Ometsuke (inspector general) (大目付)

Ometsuke was a governmental post in the Edo period belonging to Roju (the second highest post in the Edo bakufu government) in the government system, and played a role of an inspector who watched daimyo (Japanese feudal lord), koke (privileged families under Tokugawa Shogunate), and the Imperial court to protect the bakufu (Japanese feudal government headed by a shogun) from rebellion of these powers. This post was also introduced some domains as well.

In the early Edo period, Ometsuke officers were selected from daimyo, such as Munenori YAGYU, but later, from Hatamoto (direct retainers of the bakufu, which was a form of Japanese feudal government headed by a shogun) earning 3000 to 5000 koku (approx. 180 liters/koku) rice yields. Ometuse was one of the highest post among Hatamoto, being equivalent to Edojo-rusui (the post of housekeeping the Edo castle while the shogun was absent from the castle) and Karo (the chief retainer) of the gosankyo families (three privileged branch families of Tokugawa). Although Ometsuke was a Hatamoto, he watched daimyo, who earned a rice yield of at least 10,000 koku. Therefore, his social status in office was equivalent to that for a 10,000-koku class daimyo with the title of XX no kami conferred on him as well.

Entering the middle of the Edo period, the jobs of this post became more like Denrei (the post for informing daimyo of instructions from the bakufu) or Gireikan (the post in charge of etiquette) in Denchu (the Edo castle), rather than the original post for inspection. The officers in this post also took five additional posts (called Kentai), including Dochu-bugyo (the post in charge of road-related matters), shumon aratame-yaku (the post in charge of the persecution of Christians), and teppo-aratame (the post for monitoring and checking guns owned by ordinary people). The number of officers in this post was five. The Ometsuke officer in charge of Dochu-bugyo was placed in the head of the five officers. The officers functioned as a deputy of seii-taishogun (literally, great general who was to subdue the barbarians), as Kyoto shoshidai (the Kyoto deputy) and Osaka jodai (the person sent for controlling the Osaka castle) did. The Ometsuke post was placed above the Metsuke post that belonged to the Wakadoshiyori post (a managerial post in Edo bakufu), and the Ometsuke's power became increasingly stronger.
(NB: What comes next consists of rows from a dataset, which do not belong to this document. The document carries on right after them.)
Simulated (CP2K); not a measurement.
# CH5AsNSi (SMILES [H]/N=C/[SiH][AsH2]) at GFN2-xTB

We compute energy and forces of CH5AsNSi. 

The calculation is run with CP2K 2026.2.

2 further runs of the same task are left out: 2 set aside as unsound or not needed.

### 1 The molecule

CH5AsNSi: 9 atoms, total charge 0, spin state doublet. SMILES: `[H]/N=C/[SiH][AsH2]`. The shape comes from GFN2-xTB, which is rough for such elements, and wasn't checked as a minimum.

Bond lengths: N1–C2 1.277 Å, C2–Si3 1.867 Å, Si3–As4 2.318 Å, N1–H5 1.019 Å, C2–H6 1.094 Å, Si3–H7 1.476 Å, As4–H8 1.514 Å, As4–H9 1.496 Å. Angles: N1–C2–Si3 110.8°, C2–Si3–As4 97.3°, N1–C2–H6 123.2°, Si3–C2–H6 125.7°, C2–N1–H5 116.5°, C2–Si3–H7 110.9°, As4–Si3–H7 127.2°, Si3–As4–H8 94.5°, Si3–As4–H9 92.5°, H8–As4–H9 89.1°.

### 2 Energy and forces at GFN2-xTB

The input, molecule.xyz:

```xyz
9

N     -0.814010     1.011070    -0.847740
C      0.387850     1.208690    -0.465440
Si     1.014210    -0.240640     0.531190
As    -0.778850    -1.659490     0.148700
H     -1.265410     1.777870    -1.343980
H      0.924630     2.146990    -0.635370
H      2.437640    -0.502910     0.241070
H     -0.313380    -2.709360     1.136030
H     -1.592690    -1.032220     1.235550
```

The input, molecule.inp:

In a domain, the Ometsuke officers were mostly selected from the retainers of the domain who were placed under Churo (the post immediately under Karo), Ban-gashira (a post in the domain government) and Kumi-gashira (also a post in the domain government). In Satsuma domain, the post was called Yokome-gashira, and was placed after Karo and to Wakatoshiyori. The officers were appointed from samurai in such high classes as Issho-mochi (literally, a one-place holder) or Issho-mochi-kaku (the Issho-mochi level).